Lune River Fossicking Area — Overview

The most popular fossicking area in southern Tasmania is Lune River, which produces mostly lapidary material. Lune River materials include agate, carnelian, onyx and sardonyx, jasper, petrified wood and petrified fern. Occasionally agate geodes have vughs with clear quartz crystals inside, rarely citrine or amethyst. The materials are concentrated in an underground gravel layer of variable depth. In some places around Lune River you can see the material strewn on the surface, especially after logging. In other places the gravel layer is meters below the ground.

Getting to Lune River

 

Lune River is a couple of hours drive south of Hobart, on the road to Cockle Creek. The main collecting area is along the western side of the Leprena Track, but take care not to stray into the declared Lune River Fossil Site, where fossicking is not permitted. While you’re in the area, I suggest dropping in to see Boris and Chrystine’s fantastic collection of Tasmanian minerals at Lunaris Gemstones, 175 Lune River Road. If it’s your first time visit to Lune River, both Boris and Chrys are extremely knowledgeable about the area.

Collecting

If you’re interested in just a casual day out, and don’t mind collecting only small stuff, then a visit to Lune River after heavy rain or recent logging can be good. Walking around and checking the mullock heaps of previous diggers can be productive, and I’ve often found small specimens, particularly petrified wood, in this way. However, if you want to get a decent amount of large material, or at least large enough to do something with, you’re going to need to dig. The best places to dig are generally where there are a lot of other people’s diggings. This usually means that the gravel layer is not too deep.
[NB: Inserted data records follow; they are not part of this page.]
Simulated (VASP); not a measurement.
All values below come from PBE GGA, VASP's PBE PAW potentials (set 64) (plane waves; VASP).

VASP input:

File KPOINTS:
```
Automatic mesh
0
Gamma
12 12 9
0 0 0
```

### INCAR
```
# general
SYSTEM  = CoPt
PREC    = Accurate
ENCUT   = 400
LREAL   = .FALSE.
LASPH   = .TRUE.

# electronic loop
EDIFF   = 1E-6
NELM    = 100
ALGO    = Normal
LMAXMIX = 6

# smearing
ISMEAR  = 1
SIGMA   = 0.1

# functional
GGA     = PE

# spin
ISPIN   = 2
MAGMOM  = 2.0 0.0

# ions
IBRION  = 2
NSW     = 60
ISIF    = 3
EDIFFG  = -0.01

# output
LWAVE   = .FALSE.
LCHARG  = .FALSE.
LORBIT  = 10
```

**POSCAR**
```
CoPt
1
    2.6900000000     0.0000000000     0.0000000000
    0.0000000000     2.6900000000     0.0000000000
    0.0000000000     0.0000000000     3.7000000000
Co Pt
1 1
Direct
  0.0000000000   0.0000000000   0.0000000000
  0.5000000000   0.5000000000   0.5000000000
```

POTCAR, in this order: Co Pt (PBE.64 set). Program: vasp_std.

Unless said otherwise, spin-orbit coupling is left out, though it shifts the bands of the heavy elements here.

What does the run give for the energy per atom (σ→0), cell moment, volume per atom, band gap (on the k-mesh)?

There is a lot of clay in the soil in most areas, and during dry summers it can set quite hard, and the digging will be hard work, so take plenty of water. I find the digging easier in the wetter months, but be prepared: you’ll likely get very muddy. You will often find yourself digging holes below the shallow water table, and feeling around for the gravel you dislodge, and can’t actually see under the muddy water. And did I mention sometimes you have to break the ice?

Liz Kreate has a good video about digging at Lune River, and she shows the use of a soil probe, as I mentioned in my post about tools. The wash layer is fairly shallow in that spot, and towards the end of the video she has some good images of what the Lune River material looks like.

What created the Lune River deposits?

There’s been a few hypotheses as to what might have created the deposits. Nowadays it seems well accepted that it’s probably a result of volcanic activity in the Jurassic, perhaps related to the breakup of Australia from Antarctica, and the large dolerite deposits on the eastern half of the State. There are large Jurassic basalt flows in the area, and the main Lune River deposit is possibly within a mudstone/sandstone bed that could be made up in a large part of volcanic debris. The petrified wood and fern are probably the remnants of Jurassic forests that were overcome and buried by volcanic basalt (lava) or pyroclastic flows. Over millions of years their woody components were slowly replaced by opal and agate. A lot of the agates form inside what were originally air bubbles within the lava as well. If you feel like getting technical, you can find more in-depth explanations and references about the origin of the Lune River deposits here, and here. The short of it is that the tree and fern fossils are located in a sequence below the basalt, and within the section marked as Rvc in the geological map, which pretty much follows the Leprena Track and the eastern edge of the Fossicking Area.

Lune River agate

Lune River agate

The extent of the Lune River deposits is still poorly know. It is likely that the Coal Hill agates are simply a northern extension of the Lune River ones, and agate deposits, which formed inside the basalt, are more extensive than the fossils. Feel free to explore around, though you will need a prospecting licence to do so legally outside the declared Fossicking Area, and you should be careful not to stray into adjoining Fossil Sites or the World Heritage Area.